The duo from Ontario previously played together for three years at the Hill Academy (Ont.) and five years together in Junior A box lacrosse for the Brampton Excelsiors. They were on the Canadian National team in the 2016 U-19 World Championship, and before their Brampton days played together for the provincial Team Ontario.

Playing together since they were 16 years old, that on-field work has strengthened a bond and a connection that translates to offensive success on the field and leadership off of it.

“The way I will say it is that they see the game the same way,” says Cornell coach Peter Milliman. “They both see the same lanes, the same timing, the same opportunities. They’re able to communicate nonverbally very well on the field. So the connection with their eyes a lot of the times will lead to something that I think they just both see and understand without having to be vocal about it.” 

Petterson and Teat have known each other since age 5, when they used to compete against each other in minor box lacrosse. Both could be considered Canadian lacrosse royalty. Jeff is the son of Dan Teat, who amassed 670 career points in a 14-year NLL career and has coached Jeff at Brampton. Petterson is the nephew of the late Dave Huntley, an All-American at Johns Hopkins and prolific coach at every level of the sport.

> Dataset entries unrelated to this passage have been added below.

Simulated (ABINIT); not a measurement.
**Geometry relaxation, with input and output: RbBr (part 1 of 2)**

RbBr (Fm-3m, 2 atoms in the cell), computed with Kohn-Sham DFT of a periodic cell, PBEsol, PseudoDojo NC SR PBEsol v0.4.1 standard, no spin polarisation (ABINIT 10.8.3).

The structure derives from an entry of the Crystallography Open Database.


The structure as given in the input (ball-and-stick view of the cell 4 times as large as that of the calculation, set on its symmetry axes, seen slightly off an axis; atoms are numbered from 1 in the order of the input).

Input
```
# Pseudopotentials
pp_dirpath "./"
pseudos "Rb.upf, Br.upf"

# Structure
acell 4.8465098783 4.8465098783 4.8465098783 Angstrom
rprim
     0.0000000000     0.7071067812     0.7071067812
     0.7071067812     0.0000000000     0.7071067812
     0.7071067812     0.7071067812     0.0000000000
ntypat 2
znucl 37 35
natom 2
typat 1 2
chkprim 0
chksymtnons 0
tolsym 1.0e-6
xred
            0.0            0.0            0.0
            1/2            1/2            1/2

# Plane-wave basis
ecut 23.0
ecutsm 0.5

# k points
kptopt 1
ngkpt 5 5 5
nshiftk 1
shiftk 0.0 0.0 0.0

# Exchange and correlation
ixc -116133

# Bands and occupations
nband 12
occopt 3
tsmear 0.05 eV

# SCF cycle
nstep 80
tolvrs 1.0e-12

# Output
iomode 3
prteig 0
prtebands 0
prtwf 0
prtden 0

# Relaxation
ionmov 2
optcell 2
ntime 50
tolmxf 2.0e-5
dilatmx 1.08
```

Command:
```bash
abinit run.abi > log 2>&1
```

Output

Teat and Petterson began their Junior A careers together in 2014 when Dan Teat and Brampton traded for Petterson. The two also began playing together at Ontario’s Hill Academy starting in Grade 10.

“The key for them was they played together in Junior A in Brampton and at the same time, they were playing during the school year at the Hill Academy together,” says Dan Teat.  “When you start to play a full school year and then you play summer ball together, you’ve got this relationship with somebody that you are playing lacrosse with for basically the whole year.”

The two have been teammates at Cornell since 2017. The Big Red started that season 1-6 through February and March, so in early April the Cornell staff moved Petterson from midfield to join Teat at the attack.

The offense exploded.

The Big Red averaged 13 goals a game in their final month of the season and won four of their last six games. Teat alone had 43 points in the month of April and surpassed Rob Pannell’s freshman scoring record at Cornell.

The 2018 season was even better for both. Teat had a 99-point season while Petterson registered a team high-high 44 goals along with 19 assists. More importantly, Cornell went 13-5, won the Ivy League tournament and advanced to the NCAA Quarterfinals.

“I think the reason that they work so well together is because of that awareness and honestly, because I think they’re both so competitive and so unselfish at the same time,” said Milliman, who took over as Cornell’s head coach in 2019 after serving with an interim tag through 2018. “They are not looking for themselves. I can say in all the time that I’ve known them and watched them, I don’t know if I can count how many times they’ve even made a selfish play that was for them.”

Cornell is once again a premier offense in college lacrosse as Petterson and Teat play their final season in Ithaca together in 2019.

At mid-April, Teat led the team with 59 points while Petterson was third in points with 38 goals and 13 assists. Both have been boosted by the development of sophomore John Piatelli, who has 36 goals and 16 assists as the third piece in the Big Red attack. Teat is considered the team’s facilitator, able to generate scoring chances for all of his teammates, while Petterson is an outstanding finisher who operates largely without the ball.

“They’re like Gretzky-Kurri,” says Dan Teat, comparing Jeff and Clarke to the Edmonton Oilers pair that is one of the most prolific scoring duos in NHL history. “They both know where each other is on the field basically at all times. If one is doing something with the ball, they know where the other one is going to be. Especially with Jeff. Jeff has a sense about him that he knows that if given enough time, Clarke will get open. That Clarke will make a cut and all he has to do is get him the ball.”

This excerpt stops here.